A case for changing the CD case, not

March 17, 2008

Okay.  Enough is enough.  With all the innovations in packaging and so called greening of upscale products I still can’t believe I am purchasing music CDs in the same plastic jewel box used since I first got those early Pixies and Nirvana CDs in the “new” format. 

 

(photo: gearfuse.com) 

Around that time I was hired to do some research for an organization that represented the record companies/distributers re: said packaging.  To no surprise, people in our focus groups hated it and had few problems with an alternative paper sleeve, as long as it could hold the CD in place.  The jewel box (in the US anyway) continues to be the single most difficult mass produced consumer product to open – short of those plastic hang tag packages containing mice and other e-goodies that cut people open every day (a whole ‘nother story). 

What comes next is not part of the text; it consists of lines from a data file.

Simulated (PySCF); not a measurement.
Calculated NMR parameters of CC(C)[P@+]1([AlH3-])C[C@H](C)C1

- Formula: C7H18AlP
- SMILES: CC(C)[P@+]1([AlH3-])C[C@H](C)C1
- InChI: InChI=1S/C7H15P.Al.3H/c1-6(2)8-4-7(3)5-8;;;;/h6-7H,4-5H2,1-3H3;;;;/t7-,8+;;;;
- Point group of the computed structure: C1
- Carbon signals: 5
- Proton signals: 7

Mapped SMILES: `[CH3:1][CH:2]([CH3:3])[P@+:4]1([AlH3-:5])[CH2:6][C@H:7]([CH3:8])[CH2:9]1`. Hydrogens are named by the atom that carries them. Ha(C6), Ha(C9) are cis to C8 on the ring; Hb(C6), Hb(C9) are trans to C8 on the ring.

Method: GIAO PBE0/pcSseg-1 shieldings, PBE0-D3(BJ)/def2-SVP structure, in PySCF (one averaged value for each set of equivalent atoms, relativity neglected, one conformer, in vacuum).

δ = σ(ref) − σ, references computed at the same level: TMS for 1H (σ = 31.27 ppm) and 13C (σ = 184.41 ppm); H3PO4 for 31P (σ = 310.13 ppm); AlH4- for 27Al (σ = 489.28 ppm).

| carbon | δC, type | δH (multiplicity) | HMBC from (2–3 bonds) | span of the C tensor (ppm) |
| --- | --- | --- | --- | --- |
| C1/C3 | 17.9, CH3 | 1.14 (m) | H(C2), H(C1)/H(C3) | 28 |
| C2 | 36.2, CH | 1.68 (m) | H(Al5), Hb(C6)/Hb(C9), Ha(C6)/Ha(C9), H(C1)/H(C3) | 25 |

The great graphic designer Tibor Kalman, no slouch when it came to recognizing satisfying user experiences, wrote a very funny humor piece for the NY Timesalmost 10 years ago — about this very issue.  Although some artists and small record labels are demanding, and getting, alternative paper packaging, this problem still persists (Starbucks is being slammed for “mainstreaming” their musical offerings, but at least their Hear Music unit has dedicated itself to the more friendly paper packaging).  When they do use paper packaging for limited releases, the big labels use it as a PR device to show their green cred rather than make it their standard practice for all CDs. What are the record companies waiting for?  What are they thinking?

I have some hypotheses/explanations that I hope will be in the spirit of Kalman’s efforts to enlighten us those many years ago:

Anticipation: by making it almost impossible to get to your music the guys in suits are just making that moment when you actually get to play the thing that much sweeter (I once had to wait over an hour and a half for the Rollling Stones to come on after the warm up band left the stage.  Evidently they do this often).

The “album” is dead – The time it takes you to open the CD case correlates roughly to the time you’re saving by not playing the other 8 weak cuts on the album that you probably didn’t want to listen to in the first place.

-Downloads Part I: Why Bother? – the phyisical CD purchase is probably going to be replaced by “0’s” and “1’s,”  say in 10 years or so, so why change anything?

-Downloads Part II: Punishment –  Record execs figure that approx. 50% of all CD purchasers have illegally downloaded some music in the past year.  Why reward these people when they actually purchase the product?  They should all be in jail where they can’t even get near their CD collection or Limewire!

Good for Self Defense –  How many times have you watched a scene in a movie where someone breaks a bottle and threatens to use it as a weapon?  Why not use a jewel case instead?  For those AA folks who don’t have a bottle handy just grab a CD case, hit it against your old Pioneer receiver, and you’ve got a lethal weapon at the ready.  This however, could backfire in that it could be used to thwart off the download police that have just come to arrest you for stealing that new Vampire Weekend single you downloaded from that site in the Ukraine.